Lincoln, Neb. — The Nebraska football team practiced for just over two hours on Tuesday inside the Hawks Championship Center in full pads and helmets.
Defensive Coordinator Erik Chinander addressed the media after practice, commenting on the play of the defense in the team’s recent scrimmage.
“On our side of the ball, our plan was to play very basic stuff so everybody would have a chance to operate,” Chinander said. “We were just evaluating technique, effort, communication and seeing who could tackle. For the most part it went pretty well, we have some things to clean up and some moves on the depth chart to make, but it was just a good evaluation tool for our coaches and our defense.”
When prodded about the depth chart, Chinander elaborated that the coaches are evaluating what they have and thinking about how they can put their players in a position to be successful.
“So far it’s been a pretty flowing depth chart,” Chinander said. “We’ve been giving guys reps with the ones, twos and threes, whether they deserve them or not, just to see where they are at. That helps us evaluate each guy and see where they belong. Some of those guys, if they are with the twos and going against the twos, maybe they look better. Yesterday we were able to see guys who we thought were the ones go against the ones and see if they really should be there. I thought that was very important for us.”
In terms of guys that have established themselves as starters, Chinander said that there are several players who have stood out in fall camp and they are working to get the ones and twos their reps to prepare them for the season opener.
“We have another scrimmage on Friday, and I think that will help us solidify our depth chart on defense,” he said. “We have a good idea who is going to be on the field but after that scrimmage we will be able to make some decisions and be able to tell you where guys are going to fall.”
Chinander mentioned junior defensive lineman Carlos Davis as a standout in the scrimmage. He also praised the play of several members of his linebacker corps, including Mohammed Barry, Dedrick Young, Will Honas, Collin Miller and Luke Gifford. He also talked about bringing in former members of the Blackshirts to connect past Huskers with his defense.
“I’ve said it before, I think the Blackshirts is the greatest tradition in college football,” Chinander said. “Coach McBride started it and we thought it was really important to embrace the past. The bar was set really high when the tradition started. We are not there yet, but we wanted our guys to get a taste of what that standard is and how you’re are supposed to act as a Blackshirt.”

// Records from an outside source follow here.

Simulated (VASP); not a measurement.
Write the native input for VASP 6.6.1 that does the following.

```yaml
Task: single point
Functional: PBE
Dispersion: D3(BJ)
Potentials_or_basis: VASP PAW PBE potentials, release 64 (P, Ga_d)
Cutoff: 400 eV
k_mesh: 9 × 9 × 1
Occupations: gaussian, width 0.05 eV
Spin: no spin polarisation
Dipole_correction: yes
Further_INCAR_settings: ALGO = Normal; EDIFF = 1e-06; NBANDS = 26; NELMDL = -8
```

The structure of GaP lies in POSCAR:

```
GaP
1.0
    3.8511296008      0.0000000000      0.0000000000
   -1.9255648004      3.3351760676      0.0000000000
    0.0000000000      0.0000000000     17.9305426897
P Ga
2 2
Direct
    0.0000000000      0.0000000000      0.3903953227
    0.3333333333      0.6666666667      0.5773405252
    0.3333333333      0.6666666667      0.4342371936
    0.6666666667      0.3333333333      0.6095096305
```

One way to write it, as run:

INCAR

Former Huskers Grant Wistrom and Jason Peter came in last week to address the team. Chinander talked about the atmosphere when these two Blackshirts walked into the room.
“It was an electric atmosphere and the way they were talking and describing things it felt like we were practicing,” Chinander said. “It’s great for our kids to understand that it’s always on the line, whether we’re in the meeting room, lifting or stretching. You could tell when those guys were talking to us that it was on the line for them, and I think that was really cool for our kids to see. The next day we probably had our most impressive practice on defense and guys were flying around. I think that was a direct correlation to the talk that they gave to our defense.”
The Huskers will be back on the practice field on Wednesday morning. Nebraska kicks off its season on Saturday, Sept. 1 against Akron at Memorial Stadium at 7 p.m. CT.